问题
Hi i am very new to Python and Scrapy, this is my first code and i cant solve a problem that looks pretty basic.
I have the crawler set to do two things: 1- Find all pagination URLs, visit them and get some data from each page 2- Get all links listed on the results pages, visite them and crawl for each location data
I am taking the decision of each item to parse using rules with callback. I created to classes inside items.py for each parser
The second rule is processing perfect but the first is not being processed and i cant find where is the error.

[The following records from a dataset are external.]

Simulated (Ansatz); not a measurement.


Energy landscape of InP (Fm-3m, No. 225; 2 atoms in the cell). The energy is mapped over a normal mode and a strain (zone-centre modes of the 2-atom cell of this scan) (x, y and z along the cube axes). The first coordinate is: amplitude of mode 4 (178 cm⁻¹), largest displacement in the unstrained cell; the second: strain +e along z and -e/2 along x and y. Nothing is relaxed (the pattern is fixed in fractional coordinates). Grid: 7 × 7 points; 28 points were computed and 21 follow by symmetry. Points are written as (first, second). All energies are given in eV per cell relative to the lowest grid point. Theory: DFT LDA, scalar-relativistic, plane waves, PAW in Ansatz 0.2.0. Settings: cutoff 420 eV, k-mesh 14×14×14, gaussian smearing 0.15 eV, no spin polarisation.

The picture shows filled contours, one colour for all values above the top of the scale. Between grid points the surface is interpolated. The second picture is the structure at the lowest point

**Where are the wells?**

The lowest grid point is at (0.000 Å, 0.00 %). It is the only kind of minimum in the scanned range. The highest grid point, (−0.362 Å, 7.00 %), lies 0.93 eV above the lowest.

The error message that i am getting in the terminal running the crawler
2014-11-24 02:30:39-0200 [apontador] ERROR: Error processing {'city': u'BR-SP-S\xe3o Paulo',
'coordinates': {'lat': u'-23.56588', 'lng': u'-46.64777'},
'current_url': 'http://www.apontador.com.br/local/search.html?q=supermercado&loc_z=S%C3%A3o+Paulo%2C+SP&loc=S%C3%A3o+Paulo%2C+SP&loc_y=S%C3%A3o+Paulo%2C+SP',
'datetime': datetime.datetime(2014, 11, 24, 2, 30, 39, 703972),
'depth': 0,
'domain': 'apontador.com.br',
'link_cat': 'ls',
'loc_cat': u'supermercado',
'session_id': -1,
'site_name': u'Apontador',
'state': u'BR-SP'}
Traceback (most recent call last):
File "/usr/local/lib/python2.7/dist-packages/scrapy/middleware.py", line 62, in _process_chain
return process_chain(self.methods[methodname], obj, *args)
File "/usr/local/lib/python2.7/dist-packages/scrapy/utils/defer.py", line 65, in process_chain
d.callback(input)
File "/usr/lib/python2.7/dist-packages/twisted/internet/defer.py", line 382, in callback
self._startRunCallbacks(result)
File "/usr/lib/python2.7/dist-packages/twisted/internet/defer.py", line 490, in _startRunCallbacks
self._runCallbacks()
--- <exception caught here> ---
File "/usr/lib/python2.7/dist-packages/twisted/internet/defer.py", line 577, in _runCallbacks
current.result = callback(current.result, *args, **kw)
File "/locman/scrapy/locman/pipelines.py", line 37, in process_item
'neighborhood': item['neighborhood'],
File "/usr/local/lib/python2.7/dist-packages/scrapy/item.py", line 50, in __getitem__
return self._values[key]
exceptions.KeyError: 'neighborhood'
Looking at error message looks clear that scrapy is trying to process all the items in items.py, not respecting the defined item class called by each callback.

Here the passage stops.